Well. The problem with this is ConVent needs final edits soon, ConSensual will need edits, I’m trying to finish a longish short story in the ConVent universe, and meanwhile Vlad is getting very impatient about having to wait so long for me to start on Kaziklu Bey (the sequel to Impaler). I don’t blame him for that, but… Writing from inside Vlad’s head becomes all-absorbing, and I really don’t need to be channeling him right now. I also start thinking fond thoughts of impaling the next programmer to send me something with a stupid bug (I’m quite understanding about the kind of bugs that aren’t in-your-face obvious, but when I open something and get an access violation I’m not a happy software tester), and that’s just not socially acceptable.

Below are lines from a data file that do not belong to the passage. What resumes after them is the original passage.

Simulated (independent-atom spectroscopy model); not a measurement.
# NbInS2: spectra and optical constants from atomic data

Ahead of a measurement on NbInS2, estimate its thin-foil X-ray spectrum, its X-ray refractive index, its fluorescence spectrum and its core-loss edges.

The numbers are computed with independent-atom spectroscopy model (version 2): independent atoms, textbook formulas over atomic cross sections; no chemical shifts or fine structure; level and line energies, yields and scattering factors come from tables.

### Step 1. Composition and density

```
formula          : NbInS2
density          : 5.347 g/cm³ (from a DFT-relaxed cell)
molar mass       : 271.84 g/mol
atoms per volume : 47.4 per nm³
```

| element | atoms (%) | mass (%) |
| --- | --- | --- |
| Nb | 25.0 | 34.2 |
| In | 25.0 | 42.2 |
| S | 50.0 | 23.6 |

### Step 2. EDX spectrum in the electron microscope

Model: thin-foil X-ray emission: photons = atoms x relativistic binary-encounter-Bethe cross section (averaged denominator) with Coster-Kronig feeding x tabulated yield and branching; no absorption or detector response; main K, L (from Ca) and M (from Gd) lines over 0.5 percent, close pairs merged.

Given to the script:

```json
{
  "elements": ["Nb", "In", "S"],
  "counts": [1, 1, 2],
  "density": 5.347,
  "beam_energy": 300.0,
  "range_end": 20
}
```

Just in case anyone is thinking of a fitting for those nice beige jackets with the oversized sleeves, I do know what’s the real world and what’s from the world in my head. The real world is the one where the bits of me that don’t hurt, don’t work. The other ones are all my imagination, which – like most writers – is rather too vivid to be entirely comfortable sometimes. (Who am I kidding? I like it that way. It’s fun. What I don’t like is when real life gets in the way of writing all the good stuff down).

So. Ms Dark Lord shows up in my head sneaking through occupied territory with a band of goblin, orc, and troll families (don’t ask about troll babies. PLEASE don’t ask) while bitching to herself about snooty elves, and heroes who think the world revolves around their… uh… swords. And mostly trying not to think too much about Daddy because she really doesn’t need to start crying right now, and she knows Daddy’s dead because he blew up the tower with himself inside.  And the babies are sniffling and will need to get changed soon or the elves will smell them from a mile away – upwind – and the trolls are getting hungry and you don’t get between a hungry troll and food or you’ll BE food, and…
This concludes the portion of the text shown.